BECKLEY – A lawsuit filed by the estates of three miners killed in the 2010 explosion at the Upper Big Branch mine has been dismissed.

The lawsuit sought $1.5 million for each of the estates, arguing Alpha Natural Resources, which purchased Massey Energy in 2011, owed the amount to them.

Filed in July, the lawsuit was dismissed Oct. 31 by U.S. District Judge Irene Berger, of the Southern District of West Virginia.

The docket shows several entries that were sealed during the case’s three months.

Berger, in a sealed memorandum opinion, granted Alpha’s motion to dismiss, filed in August under seal.

The estates of Grover Skeens, Charles T. Davis and Cory Davis filed a lawsuit July against Alpha, which purchased Massey after the 2010 explosion that killed 29 miners.

The lawsuit says that as a result of a non-prosecution agreement signed by Alpha in December 2011, it agreed to pay $1.5 million to each of the families of the miners killed. It alleges that 11 families have not been paid, and that funds recovered in wrongful death lawsuits should not count toward that $1.5 million figure.

The attorneys representing the plaintiffs were J. Michael Ranson and Cynthia Ranson of Ranson Law Offices and G. Patrick Jacobs of Jacobs Law Office, both of Charleston.

“(A)n agreement to make voluntary restitution payments to families to avoid criminal prosecution is not the same as payments pursuant to a wrongful death claim in which monies may be paid to non-family members,” the complaint says.

“As further proof, Plaintiffs state that one group of fallen family members were paid the publically announce $1,500,000.00 in excess of whatever monies were paid to resolve wrongful death claims while a second group, including the plaintiffs, has not received said restitution payment.”
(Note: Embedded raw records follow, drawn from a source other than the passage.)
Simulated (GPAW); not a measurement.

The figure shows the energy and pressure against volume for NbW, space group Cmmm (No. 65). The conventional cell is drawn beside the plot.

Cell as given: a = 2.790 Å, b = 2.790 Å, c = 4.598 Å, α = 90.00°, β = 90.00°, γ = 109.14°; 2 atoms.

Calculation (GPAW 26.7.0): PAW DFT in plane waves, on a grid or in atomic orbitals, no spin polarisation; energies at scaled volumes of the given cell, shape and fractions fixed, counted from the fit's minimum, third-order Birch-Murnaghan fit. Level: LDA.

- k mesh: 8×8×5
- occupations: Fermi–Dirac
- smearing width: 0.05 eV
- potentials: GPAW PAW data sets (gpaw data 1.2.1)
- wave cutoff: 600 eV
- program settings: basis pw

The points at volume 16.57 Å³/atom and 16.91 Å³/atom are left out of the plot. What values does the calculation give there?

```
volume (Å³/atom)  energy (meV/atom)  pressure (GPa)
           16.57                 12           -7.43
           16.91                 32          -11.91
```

At issue is Appendix C of the non-prosecution agreement, which states “$16,500,000.00 was previously or anticipated to be paid as part of settlements with the families of eleven of the fallen miners in the actions.”

Monies paid for wrongful death settlements were not paid to “families” but instead to individuals having claims under the West Virginia Wrongful Death statute, the complaint said.

The settling parties in the wrongful death claims did not include Alpha, it added.